Transferable/Residential Nil Band capped at property value?


(clare.presley) #1

There has been a fair bit of head scratching on this and we have even sought counsel opinion but would like to seek some others please. I have an estate with a house worth £160k on H’s death 2017. W died 2010 and a NRBDT was set up with a charge on the house of her half share of £70k.
So, we can claim her TRNRB of £100k, being the default allowance. We can also claim H’s RNRB of up to £100k, so giving a maximum available of £200k, subject to the value of the house.
Could others please let me have their views on the following:

  1. My belief is that the maximum available RNRB is in my scenario, however, £90k., Being the £160k value of the house less the £90k charge. Would others agree?
  2. On an academic point, I am also of the belief that if the charge was not in existence and they each owned a half share then the maximum available RNRB would be limited to the value of the house at £160k. This is the case regardless of the fact that W had £100k default allowance under S8G(4) IHTA1984 and H had £80k of his own RNRB. As you cannot have more RNRB than you have value in the house!!! My firm understanding right from the beginning of this debacle was that you could not have more RNRB than you had house and IHT manual IHTM46020 backs this up…‘To calculate the RNRB…the first step is to establish the maximum RNRB…including any transferred RNRB…The second step is to establish the value of the QRI…The amount of RNRB available to the estate is the lower of these two values’ - https://www.gov.uk/hmrc-internal-manuals/inheritance-tax-manual/ihtm46020
  3. Finally, there appears to be a contradiction between IHTA 1984 S8G(4): - http://www.legislation.gov.uk/ukpga/1984/51/section/8G - and the IHT manual on this point. As the legislation says that if the first death occurred before 06/04/17 then the default allowance is £100k that can be transferred for use on second death. The first example given at IHTM46041 on this matter says that the default allowance when first death was in 2015 is £150k!! Am I right that this is a contradiction and the IHT manual is wrong on this point?!?!? –
    https://www.gov.uk/hmrc-internal-manuals/inheritance-tax-manual/ihtm46041

SIGH!!! Thanks in advance!

Clare Presley
Ware & Kay


(Simon James Northcott) #2

1 and 2 are correct. As for 3, the default allowance in respect of a death before 6.4.17 will on the second death be increased to the default allowance applicable on the second death.

Simon Northcott


(malcolm.gunn) #3

There is a brought forward allowance from W’s estate. HMRC’s manual is correct. Lots of us misunderstood the legislation which says that the brought forward for deaths before 6 April 2017 allowance is £100,000 (subject
only to any tapering) but what it seems to mean is that the brought forward allowance for the purposes of s8G(3)(a) is £100k. That allows the remaining part of s8(G)(3) to operate to allow the annual increments in s8(D)(5), ie £125,000 for 2018/19.

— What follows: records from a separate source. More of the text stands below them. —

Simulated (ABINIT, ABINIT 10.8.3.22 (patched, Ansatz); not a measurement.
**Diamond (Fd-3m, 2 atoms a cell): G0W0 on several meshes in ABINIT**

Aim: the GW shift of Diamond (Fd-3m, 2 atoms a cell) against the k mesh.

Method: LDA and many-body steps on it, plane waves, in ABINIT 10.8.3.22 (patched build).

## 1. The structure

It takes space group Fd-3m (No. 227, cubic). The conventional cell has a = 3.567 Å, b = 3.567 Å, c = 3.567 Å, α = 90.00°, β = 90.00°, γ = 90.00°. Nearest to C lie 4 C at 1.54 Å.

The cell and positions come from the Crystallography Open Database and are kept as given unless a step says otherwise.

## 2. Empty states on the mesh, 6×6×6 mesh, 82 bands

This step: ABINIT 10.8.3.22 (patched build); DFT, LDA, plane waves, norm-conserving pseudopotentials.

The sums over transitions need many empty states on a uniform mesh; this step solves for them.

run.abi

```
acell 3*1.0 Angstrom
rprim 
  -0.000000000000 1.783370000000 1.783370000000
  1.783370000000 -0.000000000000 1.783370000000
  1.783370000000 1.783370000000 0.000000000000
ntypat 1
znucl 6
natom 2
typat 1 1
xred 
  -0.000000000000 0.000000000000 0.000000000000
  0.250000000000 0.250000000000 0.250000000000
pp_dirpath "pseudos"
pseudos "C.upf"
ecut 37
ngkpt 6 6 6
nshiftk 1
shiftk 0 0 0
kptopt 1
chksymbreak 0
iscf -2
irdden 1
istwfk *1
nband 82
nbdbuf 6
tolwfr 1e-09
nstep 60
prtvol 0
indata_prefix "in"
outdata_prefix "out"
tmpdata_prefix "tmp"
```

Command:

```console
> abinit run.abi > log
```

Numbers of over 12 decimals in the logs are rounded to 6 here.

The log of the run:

The charge must be deducted in calculating the value of the house as it is the net value which is eligible for the RNRB; see IHTA s 162(4). If there was no secured charge but an IOU instead, this would not be deductible
for the purposes of the RNRB calculation.

Agreed - the RNRB is limited to the value of the property except where the downsizing relief applies.

I still dream of tax simplification.